Then, once you do all that, what does it get you?

...

You can't just take a system designed for another transportation mode and apply it where it wasn't intended, and expect it to be useful.
Well, in my defense I already spent about half of my original post about this explaining why it isn't any good :p So I'm not saying the freight railroads should do something like this at all. But for sport's sake:

1) I acknowledge the line-of-sight thing is a great plus for aircraft and makes it work really well over long ranges, and that buying expensive equipment to make this happen is impractical. Fortunately these transponder interrogation and reply signals would be tiny information-wise and require very little BW. So you have two choices: integrate it with voice is the best one. You could just throw a little signal right on the same voice channel outside of audio range and if you design everything right have the repeaters that are in place handle it, and it just works without buying any new equipment. Choice two is to find a secure way to do it on a lower frequency so you will have some sky wave propagation and range is no longer a problem.

2) As I said originally, you need a way for the train to know what track it's on (and preferrably speed and forward/backward, more later). It sends this information in response to interrogation. Same as you need aircraft transponders to reply with altitude information for air traffic control radar to work with the best accuracy. I'm not sure of the best way. It would help if I knew more about train signaling technology.

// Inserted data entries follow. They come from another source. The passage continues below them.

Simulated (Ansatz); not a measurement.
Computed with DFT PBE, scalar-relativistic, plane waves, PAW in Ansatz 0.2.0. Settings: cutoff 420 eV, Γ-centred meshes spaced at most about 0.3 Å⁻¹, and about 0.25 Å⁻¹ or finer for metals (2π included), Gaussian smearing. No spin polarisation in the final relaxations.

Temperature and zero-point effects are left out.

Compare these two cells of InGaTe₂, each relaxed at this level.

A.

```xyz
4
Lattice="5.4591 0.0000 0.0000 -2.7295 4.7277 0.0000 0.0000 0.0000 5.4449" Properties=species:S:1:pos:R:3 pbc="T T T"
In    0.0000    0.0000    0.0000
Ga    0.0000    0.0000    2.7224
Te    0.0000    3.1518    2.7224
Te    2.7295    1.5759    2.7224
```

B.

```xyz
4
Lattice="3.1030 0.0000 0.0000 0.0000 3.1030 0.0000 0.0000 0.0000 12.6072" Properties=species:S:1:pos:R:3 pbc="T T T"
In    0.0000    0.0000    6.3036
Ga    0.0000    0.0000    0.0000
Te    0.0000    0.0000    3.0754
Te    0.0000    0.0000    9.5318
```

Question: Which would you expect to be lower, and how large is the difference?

3) This is only for collision avoidance! I'm not proposing at all to make a whole new top-down train dispatching system based on transponders (surely GPS would be a better way to do this). So I'm not worried about any data links, computer screens, or gathering the information in a central location at all. The only entities communicating in this scheme is one locomotive to all others within range. Furthermore, since it's a 1-D problem, we can get away from having to know bearing and angle of elevation like for airplanes: distance is enough! If my computer continuously knows the distance between Alice's train and Bob's train (and of course what tracks we're on), that's enough to predict a collision. Now, we still need to know if that's distance in front or behind to tell if we're about to run into Bob or if he's overtaking us from behind! If we send the current "speedometer" reading along with info about what track we're on when our transponder is interrogated, we need only absolute distance, and can do away with directional antennas and all the rest of that!

Notice the analogy to TCAS, which mediates a discussion only between two aircraft in order to prevent a collision, and does not communicate to any centralized "dispatch".

One way around the "which track" problem is by having a different "squawk" code, for each track, siding, etc. Now if Alice and Bob are approaching each other on a double-tracked mainline on different tracks, their transponder units ignore each other because they're using different codes. One could envision maps of the route showing where the engineer must change squawk codes at certain mileposts as the train changes tracks, similar to how such a map would show slowzones today. You could find ways to automate this...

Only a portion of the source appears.